As much as coffee shapes daily life, it is shaping landscapes. Humans around the world gulp down billions of cups a day, giving little thought to the square inch or so of tropical forest loss embodied in each conventional cup. It all adds up to an annual deforestation rate of over 40,000 hectares, an area four times the size of Paris disappearing every year! Fortunately, there are ways to green coffee habits so that this crop, which originates from natural forests, is grown to its full forest-positive potential. It starts with knowing where and how the coffee is grown, and then taking action to support best practices.

Coffee as a global commodity

From Ethiopia, a centre of wild coffee biodiversity and earliest cultivation, coffee consumption spread by cultural influence and export. By the late 1800s coffee was a global commodity produced mostly on land that was once tropical cloud forest. Today, it’s grown on about 12.5 million farms in over 50 countries falling within a narrow band between the tropics where conditions are just right. Brazil, Vietnam, and Cambodia are the largest export countries in the global trade worth $19 billion and growing. Some estimates suggest coffee production will need to triple to meet consumer demand in 2050. 

Coffee’s forest footprint 

 

Practices of coffee cultivation and their impact on forests are region specific but, in general, coffee is grown at elevation where moss-laden cloud forests once stood. The forests are cleared so that coffee may be grown in the full sun, a practice that was encouraged to maximize yields but is proving unsustainable. In addition to problems of soil erosion and chemical pollution, sun-grown coffee is ill-adapted to climate change. Without the natural protections of the forest, the plants are vulnerable to extreme heat and irregular rain.

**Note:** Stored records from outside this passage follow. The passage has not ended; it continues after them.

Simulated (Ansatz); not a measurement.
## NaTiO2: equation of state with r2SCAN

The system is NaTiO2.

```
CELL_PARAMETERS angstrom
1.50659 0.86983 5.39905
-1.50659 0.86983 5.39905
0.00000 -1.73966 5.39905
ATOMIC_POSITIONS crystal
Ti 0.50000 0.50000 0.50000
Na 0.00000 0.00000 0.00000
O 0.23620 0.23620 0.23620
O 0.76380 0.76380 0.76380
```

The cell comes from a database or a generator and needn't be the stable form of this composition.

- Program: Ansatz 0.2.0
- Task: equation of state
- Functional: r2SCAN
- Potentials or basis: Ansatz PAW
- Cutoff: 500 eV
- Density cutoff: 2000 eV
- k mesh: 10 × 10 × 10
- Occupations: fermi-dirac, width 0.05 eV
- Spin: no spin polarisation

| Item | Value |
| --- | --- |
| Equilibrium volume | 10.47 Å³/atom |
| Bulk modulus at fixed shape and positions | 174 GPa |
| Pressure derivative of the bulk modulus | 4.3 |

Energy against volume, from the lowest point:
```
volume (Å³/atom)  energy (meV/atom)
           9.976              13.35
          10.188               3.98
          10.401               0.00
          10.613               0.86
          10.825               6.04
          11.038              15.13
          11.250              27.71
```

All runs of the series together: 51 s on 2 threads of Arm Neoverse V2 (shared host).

The forest-positive opportunity

 

Wild coffee’s growing characteristics provide a model for sustainable coffee farming. These perennial shrubs can live 100 years and thrive in the understories of moist tropical forests. Shade-grown coffee puts these characteristics to use: coffee is grown in the understory of existing forests, or among trees planted on farmland. 

 

Many communities already grow coffee this way. In India, for example, coffee tends to be shade-grown near sacred forests and is sometimes intercropped with spices like cinnamon and cardamom. Similarly, growers approved by leading certification systems, such as Smithsonian Bird Friendly, follow strict native tree cover requirements. Bird Friendly is backed by extensive research that demonstrates a positive relationship between bird-species biodiversity and the quality of tree canopy. 

 

Under shade, coffee can play a role in conserving biodiversity and mitigating climate change. Birds keep pests off the coffee plants, reducing need for pesticides, while robust tree canopies shield the ground from both intense heat and erosion. Fertilizer needs are reduced or eliminated. These forest-positive practices have co-benefits for farmer livelihoods. Through agroforestry and crop diversification, risk is spread and investment made in the long-term health and productivity of the land.

A woman from the CECANOR co-op harvests wild coffee beans in Peru. Image by Café Femenino.

Coffee Certification Criteria

This unsustainable production is leading to loss of rural livelihoods. It takes roughly $1.10 to $1.40 to produce a pound of coffee, but smallholder contracts based on fluctuating commodity prices can see farmers paid even less. Poor harvests on overexploited land sometimes leave farmers little choice but to abandon their fields. In other cases, forest communities are forced off land marked for expansion of coffee plantations. 

 

Unless meaningful change occurs, more tropical cloud forests will be lost. That means losing some of the world’s most biodiverse areas that are home to high numbers of species found nowhere else. Biodiversity hotspots, such as the Tropical Andes, the Mata Atlântica and the Cerrado region in Brazil, the Mesoamerican Montane Forests in Central America, and the Eastern Afromontane Forests in Ethiopia have already lost ground. Vietnam and Indonesia are more recent fronts in coffee’s forest takeover.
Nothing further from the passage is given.